Influences on other scholars

Many a Maya scholar and archaeologist were to be given their first opportunity and employment under Morley's tutelage, working on the various Carnegie projects. Of these, perhaps the two most notable were J. Eric S. Thompson and Tatiana Proskouriakoff. Thompson would shortly become the field's most dominant figure and its uncontested expert; together with Morley, he would be most responsible for promulgating the view of the ancient Maya as peaceable astronomers, obsessed with time and calendric observations. This view would become the prevailing one for the next several decades. Proskouriakoff would also go on to establish a stellar career and a lifelong association with the Carnegie Institution; however, her researches would ultimately provide the primary convincing evidence which was to later disprove much of what had been maintained by Thompson and Morley.

Eric Thompson

In 1925 a young English Cambridge anthropology student named John Eric Sidney Thompson wrote to Morley seeking employment with the Carnegie programme on digs in Central America. Thompson had studied Morley's 1915 work, and from that taught himself Maya calendrics, which were a particular passion for Morley. Thompson was accordingly hired by the Carnegie Institution at Morley's urging, and he soon found himself at work in Chichen Itza, involved with its architectural reconstruction (for which task Thompson had no particular qualifications). During the 1925–26 season, Thompson became well-acquainted with Morley, the two of them along with their wives (the newly married Thompson was in fact on his honeymoon) making several side-trips together.

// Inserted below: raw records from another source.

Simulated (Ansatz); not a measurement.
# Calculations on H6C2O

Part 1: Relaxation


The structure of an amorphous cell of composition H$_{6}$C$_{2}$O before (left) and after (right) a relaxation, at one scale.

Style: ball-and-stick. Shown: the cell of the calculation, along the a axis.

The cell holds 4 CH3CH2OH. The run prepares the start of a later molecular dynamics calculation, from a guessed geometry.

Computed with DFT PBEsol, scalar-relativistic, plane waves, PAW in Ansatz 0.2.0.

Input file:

However, at the end of the 1926 season Thompson left Carnegie's employ to take up a post offered by Chicago's Field Museum of Natural History. This post offered Thompson far greater freedom and diversity for his research. Thompson and Morley were to remain close and like-minded colleagues in spite of this move.

Tatiana Proskouriakoff

Towards the end of the Chichen Itza project, Morley came across the drawings of a young artist and draftsperson, Tatiana Proskouriakoff, who as an unpaid excavator had accompanied a 1936–37 University of Pennsylvania Museum expedition to the Maya site of Piedras Negras. The quality of her reconstructive panorama drawings (depicting what the site "might have looked like" when in use) so impressed Morley that he determined to enrol her onto the Carnegie staff. However, this was in the midst of the Great Depression and funds for hiring were scarce; it was also not clear whether Morley had the appropriate authority to do so. After several entreaties, Morley again came up with an innovative funding scheme whereby he devised two campaigns to raise money by subscription to send Proskouriakoff to Copán and the Yucatán. These were successful, and in 1939, Proskouriakoff transferred onto the Carnegie payroll, and was duly dispatched to Copán to gather data for reconstructive drawings of that site. Morley's support of Proskouriakoff was to prove fortuitous to Maya scholarship, as she would go on to a lengthy and successful career with the Carnegie Institution and to be lauded as one of the foremost Maya scholars of her time.

Excavations at Chichen Itza

Context

A Chac Mool statue, first identified by le Plongeon but later extensively documented by Morley's Chichen Itza excavations. This type of statue (whose purpose remains unclear, presumed to be related to ritual sacrifice) is also characteristic of Toltec sites, and thus provided a linkage between Chichen Itza and Central Mexico.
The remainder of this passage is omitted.